PHP was my first language, but back in 2008 it was a real mess. Not only was performance based, but there wasn’t a package system if I recall correctly and everything was just in the standard library prelude namespace. The names were also really poorly standardized and optimized for keystrokes rather than readability. Security issues were abundant across the ecosystem, and everything ran slowly. Most importantly though, everything in the ecosystem intended for it to be used as a templating language like Jinja—little bits of PHP sprinkled amid a sea of HTML tags. I remember learning Java and Python and feeling so blown away because they weren’t doing this strange inside-out template programming—they would define webserver handlers and generally decouple the application logic from the HTML. I’m staunchly of the opinion that 2008 PHP was a hot mess, but also that not long before it was the easiest path toward a functional web application. I’m sure a lot has changed in the intervening years, especially considering Facebook’s heavy investment, but nevertheless I understand why it was so heavily criticized by people who used it back then.
Since this article is about when to upgrade depending on your language, I'd like to know if there is a place with information about languages/ecosystems by "longevity", which could be time before you have to upgrade your language, time before you have to upgrade your packages, or something like that. Of course this would be a complex measure. For example, having to upgrade the language AND change code would be worse than having to upgrade the language and don't change code. Same thing for dependencies.

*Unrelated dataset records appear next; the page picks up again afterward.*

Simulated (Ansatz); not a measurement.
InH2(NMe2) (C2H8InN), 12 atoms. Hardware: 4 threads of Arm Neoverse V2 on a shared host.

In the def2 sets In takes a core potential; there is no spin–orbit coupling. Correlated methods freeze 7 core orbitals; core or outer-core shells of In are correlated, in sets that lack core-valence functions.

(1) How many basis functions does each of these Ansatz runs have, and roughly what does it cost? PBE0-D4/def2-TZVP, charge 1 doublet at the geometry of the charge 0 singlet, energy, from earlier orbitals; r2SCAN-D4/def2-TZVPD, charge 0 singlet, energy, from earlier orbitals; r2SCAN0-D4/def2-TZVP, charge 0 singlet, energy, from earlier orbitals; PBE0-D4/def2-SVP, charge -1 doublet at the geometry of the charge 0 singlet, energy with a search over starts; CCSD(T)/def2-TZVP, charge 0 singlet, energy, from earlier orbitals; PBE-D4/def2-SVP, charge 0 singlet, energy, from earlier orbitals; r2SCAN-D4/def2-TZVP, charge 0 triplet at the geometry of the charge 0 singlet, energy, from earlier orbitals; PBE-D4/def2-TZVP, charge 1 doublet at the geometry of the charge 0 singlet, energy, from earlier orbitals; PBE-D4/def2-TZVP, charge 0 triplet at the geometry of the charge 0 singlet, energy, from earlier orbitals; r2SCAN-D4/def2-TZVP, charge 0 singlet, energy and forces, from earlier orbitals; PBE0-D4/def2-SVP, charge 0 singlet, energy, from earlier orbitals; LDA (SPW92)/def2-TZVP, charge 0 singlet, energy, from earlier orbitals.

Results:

For example, Go has strong backwards compatibility guarantees, but the last supported versions is less than a year old (1.16.9). PHP's security support of 7.3 ends in a bit more than a month, for a total of 3 years of support. Node.js is a bit younger but will still have 3 years of support. Java 8 still has extended support until 2030 by Oracle. There are also things like, with PHP, you may just have to change the environment, but with Go, you would have to recompile the code.

Maybe this could be better expressed as a "maintenance cost" or "churn"? I often hear that "ecosystem X has a lot of churn", but often it's not really well justified. For example, frontend JS moves a lot, but backend JS seem to have been "stuck" on Express for quite some time, and Express itself seems stable, if a bit dated. Maybe that's because we only hear about people changing code, frameworks, best practices? I don't see a lot of articles like "my 5 years old codebase is pretty much the same as when I began", compared to "I switched from X to Y".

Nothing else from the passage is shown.